Wednesday, January 9, 2013

Crosstalk and Copper Wires

Electrical current flowing through any conductor (like the copper wires connecting his phone) will produce a surrounding electromagnetic field. If another conductor is within the surrounding field, an inductively coupled current will flow through the adjacent conductor.

Inductively Coupled Electromagnetic Flux

In the figure above current flowing through the conducting wire will produce an inductively coupled current in the adjacent wire. If the varying signal current represents a voice transmission the conversation can crossover from one line to another and voices can be heard on one line from another line conversation. Usually this is only an annoyance since crosstalk signal levels are typically low when compared with the signal levels of the conversation on the primary line. On the other hand digital data transmissions are extremely sensitive to crosstalk. Crosstalk can cause bit misinterpretation and will typically require a retransmission of the damaged data.

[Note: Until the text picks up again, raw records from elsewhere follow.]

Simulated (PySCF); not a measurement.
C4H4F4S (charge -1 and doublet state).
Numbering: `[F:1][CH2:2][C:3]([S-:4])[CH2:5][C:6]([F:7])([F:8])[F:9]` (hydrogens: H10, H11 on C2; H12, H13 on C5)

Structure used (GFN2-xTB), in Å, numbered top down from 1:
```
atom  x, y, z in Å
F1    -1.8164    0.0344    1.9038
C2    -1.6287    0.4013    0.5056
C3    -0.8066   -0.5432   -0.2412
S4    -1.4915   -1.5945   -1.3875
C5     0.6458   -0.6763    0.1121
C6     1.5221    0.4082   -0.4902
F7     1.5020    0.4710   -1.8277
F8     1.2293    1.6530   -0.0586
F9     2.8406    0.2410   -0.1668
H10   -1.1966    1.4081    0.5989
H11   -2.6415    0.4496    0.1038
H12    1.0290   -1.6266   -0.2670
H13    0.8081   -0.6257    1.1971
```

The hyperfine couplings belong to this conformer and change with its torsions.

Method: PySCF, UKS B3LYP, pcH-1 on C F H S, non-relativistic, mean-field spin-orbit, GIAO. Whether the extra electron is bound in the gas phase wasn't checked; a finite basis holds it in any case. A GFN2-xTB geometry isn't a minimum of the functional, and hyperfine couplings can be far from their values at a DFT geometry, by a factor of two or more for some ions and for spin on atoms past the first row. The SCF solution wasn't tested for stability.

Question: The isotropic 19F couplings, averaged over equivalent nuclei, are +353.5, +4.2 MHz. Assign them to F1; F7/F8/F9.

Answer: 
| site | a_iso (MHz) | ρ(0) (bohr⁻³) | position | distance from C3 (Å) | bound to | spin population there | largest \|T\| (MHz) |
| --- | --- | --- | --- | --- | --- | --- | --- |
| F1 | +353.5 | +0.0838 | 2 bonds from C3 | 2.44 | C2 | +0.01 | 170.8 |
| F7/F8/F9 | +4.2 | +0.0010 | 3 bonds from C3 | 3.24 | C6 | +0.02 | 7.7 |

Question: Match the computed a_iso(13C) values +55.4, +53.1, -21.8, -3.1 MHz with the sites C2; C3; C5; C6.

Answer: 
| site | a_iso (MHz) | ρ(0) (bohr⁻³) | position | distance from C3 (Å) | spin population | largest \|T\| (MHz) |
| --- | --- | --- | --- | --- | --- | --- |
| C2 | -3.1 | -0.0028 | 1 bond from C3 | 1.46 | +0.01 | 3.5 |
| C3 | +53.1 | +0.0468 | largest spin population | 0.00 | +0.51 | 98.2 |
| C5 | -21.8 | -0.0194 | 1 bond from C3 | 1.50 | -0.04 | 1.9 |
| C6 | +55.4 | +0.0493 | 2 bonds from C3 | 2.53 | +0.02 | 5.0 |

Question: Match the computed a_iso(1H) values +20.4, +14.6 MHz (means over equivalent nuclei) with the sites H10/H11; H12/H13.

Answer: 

There are two types of crosstalk, near end and far end.

Near End Crosstalk (NEXT)
Near end crosstalk occurs between a transmitted signal and a received signal. Transmitted signals are typically stronger that a signal that is being received and interfere with the received signals.

Near End Crosstalk

Far End Crosstalk (FEXT)
Far end crosstalk occurs between two signals transmitted in the same direction. The adjacent conductors each produce a magnetic field and can interfer with each other.

Far End Crosstalk

The most common way to reduce crosstalk between adjacent wires is to twist the wires together in a way that cancels the crosstalk flux. That's why Unshielded Twisted Pair (UTP) cabling is used for high speed data cabling like Ethernet. In addition shielding, in the form of foil or metallic braid is also used in Shielded Twisted Pair (STP) cable.